Hungary's Central Bank Raises Interest Rates Again in May

The Monetary Council of Hungary's central bank (NBH) decided again today to raise its benchmark rate by 25 basis points to 8.50% (I really do hope that these people know what they are doing, he says under his breath). This was the third consecutive meeting when the MPC decided on monetary tightening, but it may well now be the last such move in the mini rate hike cycle the bank started back in March. But even if there are no move moves in the pipeline it may be quite some time before the bank are able to bring rates back down again (hence my cryptic comment).

The increase brought Hungarian interest rates to their highest level since the 9.0%rate of January 2005.




The National Bank of Hungary (NBH) has also raised its forecast for 2009 annual average inflation to 4.2% from 3.6% in its latest quarterly Inflation Report released on today. This provides I think a big part of the explanation for the logic of today's decision.

Essentially it seems to me that with the forint trading band now abolished the currency will be very likely to come under sharp attack if any indication is given of downward movements (and this despite the recent record highs, which may well have been about taking the "ride up" on todays decision) and especially if Hungary's stagnant economy shows no signs of revival, which with interest rates at this level and fiscal policy tightening, and the eurozone slowing it is hard to see how it can (where would - apart from agriculture - the growth come from).

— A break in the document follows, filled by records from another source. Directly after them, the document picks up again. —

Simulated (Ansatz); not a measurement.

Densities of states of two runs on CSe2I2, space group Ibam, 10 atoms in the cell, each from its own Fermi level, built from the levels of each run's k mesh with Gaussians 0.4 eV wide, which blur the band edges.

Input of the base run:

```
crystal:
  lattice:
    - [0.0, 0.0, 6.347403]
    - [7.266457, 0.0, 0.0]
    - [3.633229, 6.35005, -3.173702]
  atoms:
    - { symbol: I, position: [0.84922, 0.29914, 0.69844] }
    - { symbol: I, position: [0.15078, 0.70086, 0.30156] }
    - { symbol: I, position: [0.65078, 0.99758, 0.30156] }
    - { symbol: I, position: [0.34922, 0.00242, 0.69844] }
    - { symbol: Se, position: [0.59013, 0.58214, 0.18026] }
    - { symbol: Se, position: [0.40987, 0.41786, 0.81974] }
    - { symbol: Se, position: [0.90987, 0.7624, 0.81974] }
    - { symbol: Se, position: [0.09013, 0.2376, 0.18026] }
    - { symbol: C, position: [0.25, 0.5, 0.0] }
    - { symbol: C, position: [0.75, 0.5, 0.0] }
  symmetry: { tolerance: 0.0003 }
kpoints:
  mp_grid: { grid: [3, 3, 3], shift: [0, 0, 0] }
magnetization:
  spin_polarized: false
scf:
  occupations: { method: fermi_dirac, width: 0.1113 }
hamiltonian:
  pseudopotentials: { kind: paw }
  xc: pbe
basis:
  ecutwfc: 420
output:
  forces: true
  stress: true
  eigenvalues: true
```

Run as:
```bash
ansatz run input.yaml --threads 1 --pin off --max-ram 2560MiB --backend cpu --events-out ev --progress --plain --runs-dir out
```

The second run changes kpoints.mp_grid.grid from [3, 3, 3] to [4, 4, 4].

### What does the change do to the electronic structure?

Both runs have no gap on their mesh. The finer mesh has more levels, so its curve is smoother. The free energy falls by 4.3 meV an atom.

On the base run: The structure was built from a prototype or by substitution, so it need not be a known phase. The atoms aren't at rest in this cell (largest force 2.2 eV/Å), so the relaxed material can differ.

True, inflation remains stubbornly high:



but domestic demand is still declining. Retail sales, for example:




or construction:



and the rate of increase in industrial output has weakened considerably:



while GDP is now almost stationary:

3 comments:

Anonymous said...

Edward,

http://www.bbj.hu/main/news_39806_hungary%2Bcbanker%2Bwarns%2Bof%2Bfx%2Bborrowing%2Brisks.html

"Hungarians .... took out €5.9 billion in foreign currency credit in 2007 and almost nothing in forint loans"

Is the Central Bank more concerned with avoiding default on CHF/EUR loans by making the forint internationally attractive rather than trying to control domestic demand?

The start of this "mini rate hike cycle" coincided with a peak in EUR/CHF exchange rates which have now been brought down to more 'typical' levels.

Adrian

Edward Hugh said...

Hello Adrian,

"Is the Central Bank more concerned with avoiding default on CHF/EUR loans by making the forint internationally attractive rather than trying to control domestic demand? "

A very interesting question. I am almost sure they are not trying to contain domestic demand here, since that is already so weak, as you can see from the charts, that it is hard to imagine anyone seriously wanting to do that.

Also, as you indicate in your quote, the aim can hardly be to contain domestic private credit, since there is so little of it which is within their power to influence.

They would probably argue they were trying to defend their credibity by "steering expectations" but it is also far from clear what this actually means in practice when you get behind the blurb.

Now I don't think that there is too much danger of large scale default on these loans in the short term in the range wihin which the forint had been fluctuating with the CHF, but I do think that you are right that they are trying to boost the forint upwards, and this for two closely associated reasons:

1/ Doing so can actually mildly push up domestic demand by making CHF loans more attractive (I fear monetary policy in Poland may well be running into much bigger problems here with a drift away from zloty borrowing and into euros, since domestic demand increases certainly could become a problem there), and it can also give households with CHF loans slightly more to spend since their monthly payments go down a bit.

2/ They are probably also hoping that upward appreciation in the forint will take some of the edge of imported inflation and slow inflation down domestically via this route.

But both of these effects are, IMHO, relatively small. Which means they are pretty much out of policy, especially if they don't plan to go on hiking. So the bottom line is that the Hungarian economy is effectively stuck in some kind of stagflationary dead-spot which no one seems to have much idea of what to do about.

Now.... in the longer term default on the forint loans will become a real concern for them, and this means that they are going to have a very hard time bringing interest rates down, and meantime the economy could literally wilt on the vine, since once the appetite for forint credit dries up, or people get nervous about lending more, we are left with neither fiscal nor monetary stimulus to come the rescue. Bleak indeed.

Anonymous said...

Edward,

thanks for a very detailed reply: excellent blog by the way.